Octokiddie · 2 years ago
> But the tiny insects have been causing outsized devastation to the forests in recent years, with officials grappling to get the pests under control before the spruce population is entirely decimated. Two-thirds of the spruce in the region have already been destroyed, said Alexander Ahrenhold from the Lower Saxony state forestry office, and as human-caused climate change makes the region drier and the trees more favorable homes for the beetles’ larvae, forest conservationists are preparing for the worst.

It seems this is not exactly new:

> Around 1800, large swathes of the Harz were deforested. The less resistant spruce monoculture, that arose as a consequence of the mining industry in the Upper Harz, was largely destroyed by a bark beetle outbreak and a storm of hurricane proportions in November 1800. This largest known bark beetle infestation in the Harz was known as the Große Wurmtrocknis, and destroyed about 30,000 hectares (74,000 acres) of spruce forest and lasted about for 20 years. The woods were largely reforested with spruce. Continuous problems with bark beetle and storms were the negative side effects of mining in the Harz Mountains.

https://en.wikipedia.org/wiki/Harz

> In the longer term, mixing other tree species into the forest could be a solution, Ahrenhold said. “It makes sense to plant other conifers that can cope better with these conditions, especially on south-facing slopes and on very dry soil,” he said.

The AP article fails to mention the massive amount of deforestation and animal depopulation that's occurred for centuries now, but which is well-documented in the Wikipedia article. This gives the misleading impression that what's happening now is somehow unprecedented.

The issue, it seems, is that trying to "manage" the land doesn't work. It may even be more the root of the problem than the solution.

myshpa · 2 years ago
> The problem, it seems, is trying to "manage" the land, which has not worked in the past and seems unlikely to work in the future.

Money, as always.

blakesterz · 2 years ago
Similar situation here in NY, the ash trees are pretty much wiped out:

https://www.dec.ny.gov/animals/7253.html

These were some of the most common trees around until this damn bugs got here. The emerald ash borer (EAB) (Agrilus planipennis) is an invasive beetle from Asia that infests and kills North American ash species (Fraxinus sp.) including green, white, black and blue ash. All of New York's native ash trees are susceptible to EAB.

mattpallissard · 2 years ago
Same thing happened where I'm from, Illinois, a decade ago or so. They were basically all wiped out.

However the past few times I've visited I've actually noticed both young ash trees and old "dead" trees that had been cut down to the stump with new growth.

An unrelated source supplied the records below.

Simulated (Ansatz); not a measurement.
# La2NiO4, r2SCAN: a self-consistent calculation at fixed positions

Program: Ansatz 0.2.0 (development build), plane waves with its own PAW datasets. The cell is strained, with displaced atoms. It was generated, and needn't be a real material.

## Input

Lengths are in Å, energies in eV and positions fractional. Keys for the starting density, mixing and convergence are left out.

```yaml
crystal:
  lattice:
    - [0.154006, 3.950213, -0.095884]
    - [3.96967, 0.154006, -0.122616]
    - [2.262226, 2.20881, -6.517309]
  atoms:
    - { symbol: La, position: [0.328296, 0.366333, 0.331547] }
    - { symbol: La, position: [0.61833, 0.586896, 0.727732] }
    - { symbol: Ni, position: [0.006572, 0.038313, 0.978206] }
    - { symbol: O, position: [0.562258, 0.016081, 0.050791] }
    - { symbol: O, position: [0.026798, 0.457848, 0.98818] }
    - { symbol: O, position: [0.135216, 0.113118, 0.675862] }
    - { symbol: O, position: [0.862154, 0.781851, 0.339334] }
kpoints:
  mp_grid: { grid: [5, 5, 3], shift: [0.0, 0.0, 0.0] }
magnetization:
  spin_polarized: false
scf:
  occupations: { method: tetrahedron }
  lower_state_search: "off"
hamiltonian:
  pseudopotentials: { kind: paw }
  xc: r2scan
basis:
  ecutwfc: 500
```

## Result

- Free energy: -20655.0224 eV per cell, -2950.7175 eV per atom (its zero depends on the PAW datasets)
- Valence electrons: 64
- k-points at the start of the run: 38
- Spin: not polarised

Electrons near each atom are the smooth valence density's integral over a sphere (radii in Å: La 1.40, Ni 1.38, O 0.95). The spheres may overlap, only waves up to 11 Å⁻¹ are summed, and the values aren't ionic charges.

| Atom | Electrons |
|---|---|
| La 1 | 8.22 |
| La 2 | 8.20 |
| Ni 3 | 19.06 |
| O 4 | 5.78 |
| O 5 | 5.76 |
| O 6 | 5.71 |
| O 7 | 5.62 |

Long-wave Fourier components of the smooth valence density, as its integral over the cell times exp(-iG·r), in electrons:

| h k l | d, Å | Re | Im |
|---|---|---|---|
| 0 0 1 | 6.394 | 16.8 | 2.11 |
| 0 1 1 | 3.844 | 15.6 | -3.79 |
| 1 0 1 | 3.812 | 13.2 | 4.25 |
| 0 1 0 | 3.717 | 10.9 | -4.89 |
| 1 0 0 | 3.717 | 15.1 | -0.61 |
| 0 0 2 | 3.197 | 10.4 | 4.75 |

It makes me wonder if there'll be new a balance struck where there will be ash trees, and there will be ash borer, just fewer of each.

unboxingelf · 2 years ago
Similar on the west coast in Oregon - bark beetles decimating douglas fir and pine.
hedora · 2 years ago
They're also rampant around the SF bay area; they mostly leave the native trees alone, but I'm staring at a massive dead pine tree that was healthy a few years ago.

The damage in the article looks different though. Our beetles seem to focus on a ring of bark near the ground, so they don't have to eat nearly as much to kill the tree.

jansan · 2 years ago
I remember that when I was in school good parts of the Harz mountains were destroyed by the Bark Beetle, but at that time it was acid rain that made matters worse. It was a poster example of the Waldsterben (dying of forests) at that time. This phenomenon has been politically abused at least since the 80s.
flohofwoe · 2 years ago
The classic 1980's "Waldsterben" meme photo was a strip of dead forest along the Czech border near the Fichtelberg though, this was most likely caused by dirty coal power station emissions from across the border, at times the air would reek of cat piss which we used to call "Bohemian Air".. or maybe better translated as "Bohemian Wind" :)
jansan · 2 years ago
That acid rain certainly had an effect in some regions, but people at that time were very fast to attribute every single dying tree to that cause, just like today they do it with climate change. However, Bark Beetles don't need any helpers like acid rain or climate change, they can destroy a forest perfectly by themselves if they are in the right mood.